Witherspoon, who was recruited from Scotland to be Princeton’s president, was a signer of the Declaration of Independence (at risk of imprisonment or death) and a leader of the Continental Congress and the Presbyterian Church during his tenure from 1768-1994, which included saving the University from bankruptcy.
He was described at the time of the statue’s installation as “one of the most towering figures in Princeton’s history” by then-Vice President and Secretary of the University Robert Durkee, who added that “the creation of such a compelling sculpture by a gifted artist presented us with a tangible way to remind all who live, work and visit on this campus of the pivotal role Witherspoon played in shaping this University and this nation.”
The case for removing the statue is that Witherspoon owned slaves, as did a majority of the signers of the Declaration of Independence, and opposed immediate abolition of slavery.

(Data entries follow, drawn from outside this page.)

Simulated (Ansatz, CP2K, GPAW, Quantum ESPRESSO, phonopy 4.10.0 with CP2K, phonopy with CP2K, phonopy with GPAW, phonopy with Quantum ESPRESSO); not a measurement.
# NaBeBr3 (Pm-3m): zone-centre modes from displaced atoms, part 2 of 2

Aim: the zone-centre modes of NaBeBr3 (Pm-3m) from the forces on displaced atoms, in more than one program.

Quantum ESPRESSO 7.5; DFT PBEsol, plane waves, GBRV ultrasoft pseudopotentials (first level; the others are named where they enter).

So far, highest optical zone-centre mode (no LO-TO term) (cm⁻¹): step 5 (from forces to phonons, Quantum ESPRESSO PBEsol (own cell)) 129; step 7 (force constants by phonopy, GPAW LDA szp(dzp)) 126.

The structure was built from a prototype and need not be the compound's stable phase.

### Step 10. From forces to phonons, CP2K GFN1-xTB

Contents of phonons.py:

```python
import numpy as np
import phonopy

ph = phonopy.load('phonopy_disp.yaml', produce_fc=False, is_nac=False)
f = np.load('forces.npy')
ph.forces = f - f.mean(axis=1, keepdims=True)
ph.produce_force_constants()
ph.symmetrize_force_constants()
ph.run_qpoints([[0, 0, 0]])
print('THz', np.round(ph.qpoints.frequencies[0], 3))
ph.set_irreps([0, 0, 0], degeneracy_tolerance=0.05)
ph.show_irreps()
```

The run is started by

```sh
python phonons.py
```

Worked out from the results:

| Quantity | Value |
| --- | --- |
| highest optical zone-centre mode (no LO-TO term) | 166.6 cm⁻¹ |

The case for keeping the statue in place is that Witherspoon consistently supported total, though gradual, abolition of slavery; that he appears to have arranged for the emancipation of his own two slaves after his death, fragmentary New Jersey tax ratable records suggest; that he baptized a fugitive slave; and that he tutored free black men at Princeton.
Moreover, in his political life, as respected Princeton History Professor Sean Wilentz stressed at the April 26 Witherspoon symposium, Witherspoon “challenged the pro-slavery claim that abolition was unlawful, still the dominant view in New Jersey politics. And he did so unequivocally as a member of the New Jersey General Assembly.” Wilentz added:“Witherspoon not only upheld that idea, the pro-abolitionist idea; he actually acted on it.”
These historical facts, to which none of the speakers at the November 3 symposium alluded, suggest that John Witherspoon was enlightened for his time about slavery -- far more so than George Washington (more than 100 slaves plus his wife’s more than 200), Thomas Jefferson (more than 600 slaves), and James Madison (more than 100), whom Witherspoon taught at Princeton. Moreover, Witherspoon stood out among them in his willingness to educate black people.
But the historical evidence favorable to Witherspoon played no apparent role in the presenters’ analyses. More generally, Witherspoon’s critics and the public have been misinformed by themisleading portrayals of his relation to slavery both by two online essays created by the Princeton & Slavery Project — “John Witherspoon” and“Princeton and Abolition” -- and by the official University website’s section headed “To Be Known and Heard: Systemic Racism and Princeton University.”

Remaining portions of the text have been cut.